Part 2 - 7.12.21

Part 1 - 21.12.21

 

Imagine yourself here, the night all scattered around you.

 

A Line of Tiny Soaps is an audio work built from text, field recording and sounds. Listening returns to indeterminacy and the night, landing in time for the winter solstice. Part 2 will be released first on the 7th and Part 1 will follow on the 21st December, when the gradual closing in of darkness stops, reversing us out of the present, week, month and year.

 

What would it be like to live inside one type of sound for a whole life?

 

Textures of ‘found sound’ are combined to score a polyphonic voicing of text. Where ‘found sound’ is normally meant as the use of ‘noise’ in musical compositions, here, it’s extended to include field recordings at gigs or other live events. Music fighting for its place on the street through closed car windows, or ‘found’ outside nightclubs.

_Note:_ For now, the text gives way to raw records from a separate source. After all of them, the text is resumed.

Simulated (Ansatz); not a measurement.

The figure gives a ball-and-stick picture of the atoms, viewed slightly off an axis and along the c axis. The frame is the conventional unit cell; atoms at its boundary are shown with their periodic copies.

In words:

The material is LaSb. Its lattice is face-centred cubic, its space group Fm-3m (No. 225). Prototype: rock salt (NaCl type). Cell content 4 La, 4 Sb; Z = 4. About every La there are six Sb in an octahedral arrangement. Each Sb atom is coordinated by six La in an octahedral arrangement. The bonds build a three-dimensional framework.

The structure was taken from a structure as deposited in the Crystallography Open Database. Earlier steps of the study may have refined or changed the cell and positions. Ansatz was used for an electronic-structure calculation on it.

When field recording is a link between land and sound, time begins to bend and pull itself into unlikely shapes. Where we hear a song sang (in Irish and English) in Ballycastle in 1963, we might then hear the smoke machine on the dancefloor of Thompson’s Garage, Belfast, filling the room. Music and celebration thread throughout the work as reflection on the contemporary mid-winter rituals we continue to take part in, winter solstice having been celebrated for thousands of years.

Describing ‘two states’, the text in A Line of Tiny Soaps leaves ambiguous whether the ‘two states’ spoken of are emotional states or political entities. Driving words into sentences and performed in a process of sense-making and unmaking, the writing is informed by and formed of various research questions, such as the changing narrative in Belfast around learning the Irish language, and the position of language in relation to speech, reading as listening.

Whilst not on the surface close to conversation, the work considers the loop created where speech informs story, and the stories that become history. A close reading of the everyday mixes with small fictions set in school or the living room. We might encounter imagined artworks screened at the top of a mountain, before returning to the street in stereo sound.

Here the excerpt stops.